Minimally invasive vectorization of Kwant
Here's a plan to vectorize Kwant with a minimal amount of changes. The idea is that this is something that can be coded quickly, but is still very useful, and comprises a useful step forward towards more generalized systems/operators.
In the following, I only speak about finite systems. Infinite systems should be a straightforward generalization.
Vectorization of low-level systems
A kwant (low-level) system provides two things:
(1) A graph whose nodes (=sites) and edges (=hoppings) are densely numbered, each starting with zero.
(2) A way to obtain an element of the Hamiltonian matrix that is identified by two site indices and may further depend on system parameters.
I propose to extend the low-level system API in the following way:
We introduce numbered "value kinds". (I'm looking for a better name, how about "part"? I don't want to say "term", because of the limitation that each site/hopping belongs only to one value kind.) Each site and each hopping has exactly one value kind associated with it. This association is exposed by the API in two ways: two arrays that store the value kind index for each site and hopping, and for each value kind, a sequence of the associated site/hopping indices.
(We probably want to restrict a given value kind to either sites or hoppings. We even might have two separate numberings, one for site value kinds and one for hopping value kinds, but then, we may also have a single common numbering. This is a detail to be discussed.)
We add a new method that allows to query a single value kind in a vectorized way for all the associated sites/hoppings at once. That method takes the value kind index, and system parameters. It returns a dense 3D array of the shape (n, a, b) where n is the number of sites/hoppings that share the value kind, and (a, b) is the size of the matrix element. Obviously this implies that all values that share the same kind have the same matrix shape (for the same parameters).
For each value kind, we list the necessary parameters.
Observe that the above allows to implement
hamiltonian_submatrix efficiently. It also preserves the numbering of sites and hoppings, so that existing user scripts continue to work unchanged.
Still, to simplify our lifes, we might want to deprecate
hamiltonian_submatrix, and even break support for calling it in the fully general way. In practice,
hamiltonian_submatrix is either called for the full system, or for the unit cell and the inter-cell hopping of a lead.

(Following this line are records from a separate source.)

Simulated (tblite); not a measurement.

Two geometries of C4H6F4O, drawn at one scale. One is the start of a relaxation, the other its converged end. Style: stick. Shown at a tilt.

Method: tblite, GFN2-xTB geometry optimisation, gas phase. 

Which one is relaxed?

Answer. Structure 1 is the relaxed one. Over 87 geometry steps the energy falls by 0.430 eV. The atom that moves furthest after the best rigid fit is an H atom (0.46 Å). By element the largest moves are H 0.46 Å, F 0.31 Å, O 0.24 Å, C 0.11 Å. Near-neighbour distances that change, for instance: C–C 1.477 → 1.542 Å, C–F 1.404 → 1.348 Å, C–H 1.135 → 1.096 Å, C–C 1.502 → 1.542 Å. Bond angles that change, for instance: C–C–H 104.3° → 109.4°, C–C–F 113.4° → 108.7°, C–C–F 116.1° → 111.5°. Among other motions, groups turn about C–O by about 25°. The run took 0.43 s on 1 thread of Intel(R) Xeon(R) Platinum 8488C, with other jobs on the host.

Vectorized finalized builders
How to implement the above API for finalized builders?
We introduce a new
SiteArray class that associates multiple tags with a single site family. It's API is like the one of
Site, but in plural (except for
family). So, there's
positions that each return a sequence. Note that for the common Bravais lattices, both
positions can return a single dense 2D array of numbers.
From the user's perspective, vectorized builders are created in exactly the same way. The only difference is that value functions receive
SiteArray instances instead of
Site, and return arrays of values. In addition, vectorization needs to be enabled somehow. This could be done with a global switch, e.g. by calling
Of course finalized builders have to provide the new vectorized low-level system API as well as the old one. Observe that providing the old one, i.e. the
hamiltonian method poses no problem. We can keep the old code and only adapt it very slightly to call vectorized value functions with site arrays of length one.
The vectorized evaluation interface can be also provided efficiently. Note that builder is free to classify values as value kinds within the constraints imposed by the low level system API (i.e. compatible matrix sizes). So, it makes sense to classify as one value kind all sites or hoppings that share the same value function and in addition share the same site family (pair). For example, for graphene with one kind of onsite value function and one hopping value function, there will be two kinds of onsite values (one for each site family), and one or two types of hopping kinds. (That depends on whether the user has specified only A->B kind of hoppings or also B->A hoppings. IIRC builder will remember the one that has been set.) The Hermitian conjugate opposite hoppings can be treated with the same approach as currently.
Constant values of the same shape that are defined on the same site families should be probably also classified as a single kind of value. If we want, we can treat the case where all of the matrices are equal specially, for example by adopting a storage convention that is similar to NumPy's broadcasting, i.e. instead of storing 100 times the same onsite matrix (
[M, M, M, ...]) we store it just once (
[M]) in a sequence of length 1.
Vectorized low-level systems should expose a
site_arrays attribute that contains a sequence of
SiteArray instances, that contains the same information as
sites today, but using drastically less Python objects. The old
sites attribute will continue to exist for backwards compatibility, but it could be made to create site objects on-demand, so that they don't have to be stored.
So, when the request arrives (by the low-level API) to evaluate the Hamiltonian for a given value kind, the finalized builder has to get hold of the necessary site arrays before it can call the user-provided value function. These can be built on-demand efficiently by a piece of Cython code or perhaps even by clever usage of NumPy.
The above does not include any vectorization of the
Builder class, that still contains a dictionary with individual sites as keys. So construction and finalization of builders won't be any faster. Speeding up builders is a separate project.
I wrote here previously:
We can consider making
Sitea derived class of
I no longer think that this is a good idea. Instead, it seems much more natural and useful if site arrays are (fancy-indexable) sequences of sites. (However, exposing the sequence API is something that is optional and can be postponed.) This means, that unlike sites, site arrays should not be two-tuples of family and tag(s).
Sites could be moved to
kwant.system at this occasion.
If we want to implement the code that assembled the
SiteArrays upon evaluation of a finalized builder in Python using NumPy, we may have to modify the internals of
graph.CGraph, at least such that it exposes the arrays it stores as NumPy arrays. Currently the arrays are simply C pointers to memory. That was not done initially, because of limitation of Cython that have disappeared since. It can well be that the
graph submodule can be drastically simplifed or even replaced by something else.